Introduction
This article demonstrates one problem that can occur if you calibrate a material model to all experimental data, but forget to consider the initial Young’s modulus. As I will show below, it is possible to calibrate a material model that accurately matches the experimental data in an average sense, but still gives really bad predictions in a FE model. In this case the problem can be caused by a bad prediction of the Young’s modulus.
Experimental Data
In my example I will use the experimental data shown below. The CPVC material was tested in uniaxial tension at two different strain rates. Two of the tests also measured the unloading response of the material. The monotonic tension test was to failure, but I will not calibrate a failure model in this case.
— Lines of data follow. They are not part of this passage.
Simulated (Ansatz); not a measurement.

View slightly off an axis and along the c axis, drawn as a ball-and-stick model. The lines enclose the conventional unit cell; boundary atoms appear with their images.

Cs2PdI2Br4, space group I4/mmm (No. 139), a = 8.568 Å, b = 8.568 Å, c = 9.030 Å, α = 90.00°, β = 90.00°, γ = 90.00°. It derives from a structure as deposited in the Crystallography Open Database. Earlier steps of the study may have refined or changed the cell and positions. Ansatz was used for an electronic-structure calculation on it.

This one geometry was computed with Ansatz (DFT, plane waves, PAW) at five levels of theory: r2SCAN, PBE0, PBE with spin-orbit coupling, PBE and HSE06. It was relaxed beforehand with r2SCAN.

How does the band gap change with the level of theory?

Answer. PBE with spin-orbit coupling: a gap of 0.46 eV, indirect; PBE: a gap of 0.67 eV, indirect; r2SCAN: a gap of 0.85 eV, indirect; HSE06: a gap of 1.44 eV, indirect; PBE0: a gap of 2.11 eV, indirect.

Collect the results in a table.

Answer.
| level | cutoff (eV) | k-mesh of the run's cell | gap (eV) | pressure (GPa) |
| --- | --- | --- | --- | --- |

In addition to the uniaxial stress-strain data, I also experimentally measured the force it takes to stretched a 100 mm long strip (with a single center hole with a diameter of 2 mm) a total distance of 1 mm. The experimentally measured force was 212.1 N. The plan here is to calibrate a material model to the uniaxial tension data, and then see how accurately that model can predict the tension test of a strip with a hole!

Material Model Calibration 1: Bergstrom-Boyce Model
I calibrated the Ansys implementation of the Bergstrom-Boyce (BB) model to the experimental data using MCalibration. I would typically not recommend or use the BB-model for thermoplastics (it is better for elastomers), but the model is a good example model in this case. The best calibration that I could create is shown in the figure below. The average error of the model is about 17%, not too great but not terrible either…

I then inserted the calibrated BB-model into an Ansys FE model of the tension strip with a hole. The predicted force required to reach the target displacement was 109.4 N. This is about 50% of the real value. Terrible. It is interesting that the prediction is to bad since the uniaxial calibration had an error of “only” 17%.

The reason the FE simulation is so inaccurate is that although the average material model model prediction error is low, the predicted error at small strains is very large! That is, we forgot about the Young’s modulus.
Material Model Calibration 2: Bergstrom-Boyce Mode
To investigate this further I created another calibration again using the Ansys Bergstrom-Boyce (BB) material model. In this case I added one more load case for “E-modulus” with a target E-modulus value of 2,380 MPa, and a load case fitness weight factor of 10. This additional constraint forces MCalibration to select material parameters that give that target modulus value. The figure below shows the final stress-strain predictions. Note that the average error for this material model is 22%, which is worse than in example 1 above.

I then reran the Ansys FE simulation of a strip with a hole with the new material model (see figure below). In this case the force required to pull the strip to the target length was 234 N. Which is significantly more accurate than in the first case!

Summary
The key lesson here is: Don’t forget the Young’s modulus. A material model material model with a low average error may still be VERY inaccurate if the initial modulus is not accurately captured. Fortunately, it is easy to fix this in MCalibration: just add a E-modulus load case!